In December I cleared out a storage locker, reviving objects and detritus from as far back as Kindergarten. I threw out a healthy chunk of that stuff but for the most part I set aside what remains, which is still a lot of crap.
I don’t know how long I’ll let this stuff fester without manning up and throwing stuff away. Just now I discovered that at some point I thought I needed to make about 100 photocopies of my college diploma and transcript. I can get rid of those now, right?
Here is a Polaroid shot of me outside the Juilliard School in what I am pretty certain was early 1986, during my senior year of high school. I was wearing an Oxford University sweatshirt because for some reason that was a fashion in the 1980s, or at least I thought it was. I never visited Oxford. I got the sweatshirt at a mall in Tampa.
I auditioned for 4 of the major conservatories: Juilliard, Eastman, Peabody, and Oberlin. I got into all those except for Juilliard. Even in the rejection-sensitive days of high school this never bothered me, and my mother and I both knew that coming to New York to audition for Juilliard was more about coming to New York than anything else. One of the interviewers at Juilliard droned on and on about how I was only 18, and that he considered that awfully young to be rattling Juilliard’s cage. He was right, at least with regard to my level of development.

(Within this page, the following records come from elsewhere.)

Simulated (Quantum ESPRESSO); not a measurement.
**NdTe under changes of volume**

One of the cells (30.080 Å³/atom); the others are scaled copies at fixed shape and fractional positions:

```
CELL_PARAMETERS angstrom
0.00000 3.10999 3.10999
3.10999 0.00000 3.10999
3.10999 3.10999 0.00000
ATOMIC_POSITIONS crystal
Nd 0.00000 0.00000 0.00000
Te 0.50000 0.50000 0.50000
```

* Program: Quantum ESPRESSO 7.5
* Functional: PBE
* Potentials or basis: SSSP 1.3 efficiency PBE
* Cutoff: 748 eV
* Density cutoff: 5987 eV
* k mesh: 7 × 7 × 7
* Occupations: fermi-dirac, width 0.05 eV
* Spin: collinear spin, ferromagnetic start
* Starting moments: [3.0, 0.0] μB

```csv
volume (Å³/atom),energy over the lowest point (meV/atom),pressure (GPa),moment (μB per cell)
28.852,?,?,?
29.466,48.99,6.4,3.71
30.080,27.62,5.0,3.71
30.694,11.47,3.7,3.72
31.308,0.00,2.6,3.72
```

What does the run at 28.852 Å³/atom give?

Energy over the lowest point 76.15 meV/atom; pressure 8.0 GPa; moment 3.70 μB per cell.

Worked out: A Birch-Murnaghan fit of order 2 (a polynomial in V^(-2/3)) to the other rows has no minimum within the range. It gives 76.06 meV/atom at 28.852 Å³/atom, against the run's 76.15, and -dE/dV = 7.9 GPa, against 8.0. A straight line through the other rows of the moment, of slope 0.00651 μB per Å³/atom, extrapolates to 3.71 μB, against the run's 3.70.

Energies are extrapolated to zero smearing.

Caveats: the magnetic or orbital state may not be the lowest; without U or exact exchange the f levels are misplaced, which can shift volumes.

I assume I played Chopin’s Polonaise-Fantaisie, Op. 61; and the B-Flat Prelude and Fugue from Book 1 of Bach’s Well-Tempered Clavier. The expectation for these auditions was that you’d play one piece representative of the major eras in classical music: Baroque, Classical, Romantic, and 20th Century. So Bach was Baroque and Chopin was Romantic but I have no memory of what other two pieces I might have played, and I have zero memory of the audition itself.
The front of Juilliard no longer looks like it does in the above photo, since the compound has been renovated. This was technically not my first trip to New York but it might as well have been. The family came to New York to visit a friend of my mother’s in Forest Hills, but I was 4 or 5 at the time and have zero memory of being here. We were getting ready to drive cross-country to San Francisco in a Winnebago, then on to Laos.
4½ years after this picture was taken I moved to New York and got a job at Tower Records, right across the street from where the picture was taken. My mother and I must have gone into Tower on that visit in 1986 but I do not remember it. I clearly remember visiting Patelson’s, the sheet music store on 56th Street behind Carnegie Hall. That place is also gone now.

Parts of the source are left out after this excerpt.